Monday, April 17, 2006

A Strong Lesson About Modularity

Last week I learned a strong lesson about modularity: “Investigate before you take the easy route”. It started with a problem on the Felix mailing list. A Felix user had experienced Class Not Found exceptions for a Swing class that he did not use at all. Inspecting his code, there was no sign of him using that Swing class; the only reference was to a class that used the culprit as super class. The OSGi specifications only mandate the imports of classes you directly use.

The suspicion quickly turned to the boot class path. Normally, a VM uses hierarchical delegation. If a class loader gets a request for a class, it should first ask its parent loader, which should ask its parent, etc. The VM’s loader is at the root. This is a simple delegation policy with flaws (but that is another story).

However, the OSGi specifications forbid the delegation to the parent except for java.* packages. Why? We had found that bundles did not import packages they expected to be on the boot class path. This made it impossible to replace or add those packages by other bundles because the other bundles were never consulted; the request was delegated to the boot class before the package lookup was done.

Substitutability is one of the best features that an OSGi framework brings along, it was therefore clear that we had to deny the automatic parent lookup. This requires frameworks to export any packages that are on the boot class path.

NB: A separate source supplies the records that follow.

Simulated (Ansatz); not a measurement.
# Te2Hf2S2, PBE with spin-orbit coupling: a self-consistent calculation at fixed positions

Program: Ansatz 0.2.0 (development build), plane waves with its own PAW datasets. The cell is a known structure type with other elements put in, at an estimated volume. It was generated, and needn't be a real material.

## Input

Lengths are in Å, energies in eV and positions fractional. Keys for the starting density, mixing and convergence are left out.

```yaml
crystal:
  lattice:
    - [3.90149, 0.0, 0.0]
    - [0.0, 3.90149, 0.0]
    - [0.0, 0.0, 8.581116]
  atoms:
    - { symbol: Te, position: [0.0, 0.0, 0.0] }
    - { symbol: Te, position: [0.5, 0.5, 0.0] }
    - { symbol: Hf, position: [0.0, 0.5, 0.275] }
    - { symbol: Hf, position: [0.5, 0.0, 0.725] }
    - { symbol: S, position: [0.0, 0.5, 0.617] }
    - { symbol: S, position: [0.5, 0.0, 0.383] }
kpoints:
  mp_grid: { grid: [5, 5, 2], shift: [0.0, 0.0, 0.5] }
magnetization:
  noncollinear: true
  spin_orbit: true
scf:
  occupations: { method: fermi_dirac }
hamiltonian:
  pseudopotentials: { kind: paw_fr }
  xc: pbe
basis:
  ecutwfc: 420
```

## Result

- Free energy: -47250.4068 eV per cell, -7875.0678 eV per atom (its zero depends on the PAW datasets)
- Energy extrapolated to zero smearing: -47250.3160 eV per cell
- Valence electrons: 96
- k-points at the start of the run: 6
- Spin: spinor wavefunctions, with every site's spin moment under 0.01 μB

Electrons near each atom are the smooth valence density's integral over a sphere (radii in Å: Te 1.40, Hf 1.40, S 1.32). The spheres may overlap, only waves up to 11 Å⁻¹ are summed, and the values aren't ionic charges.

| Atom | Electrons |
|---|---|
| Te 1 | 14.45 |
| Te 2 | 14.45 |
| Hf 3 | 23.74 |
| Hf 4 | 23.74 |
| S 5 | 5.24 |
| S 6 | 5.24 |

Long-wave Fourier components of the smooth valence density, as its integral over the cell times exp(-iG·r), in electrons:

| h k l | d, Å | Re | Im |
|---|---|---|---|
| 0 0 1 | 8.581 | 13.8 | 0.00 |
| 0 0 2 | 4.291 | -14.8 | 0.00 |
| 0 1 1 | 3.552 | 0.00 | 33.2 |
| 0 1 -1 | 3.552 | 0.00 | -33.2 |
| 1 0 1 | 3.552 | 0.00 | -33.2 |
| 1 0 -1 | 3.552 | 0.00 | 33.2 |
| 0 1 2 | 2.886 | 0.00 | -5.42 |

However, unfortunately there is code delivered with the Java VM that implicitly assumes the parent delegation model. When it needs to load a class it uses whatever class loader is at hand, assuming that in the end the boot class path loader is used and the class is found in the end. It should be clear from the previous description that this is not true for an OSGi framework, causing seemingly random failures in bundles. In a previous version of Java there was a VM bug in the verifier that used the wrong class loader, breaking the modularity, which did not help as well. For pragmatic reasons we therefore added the org.osgi.framework.bootdelegation (Section 3.8.3) property. This property is a list of packages that requires delegation to the boot class path, bypassing the controlled class loading mechanism.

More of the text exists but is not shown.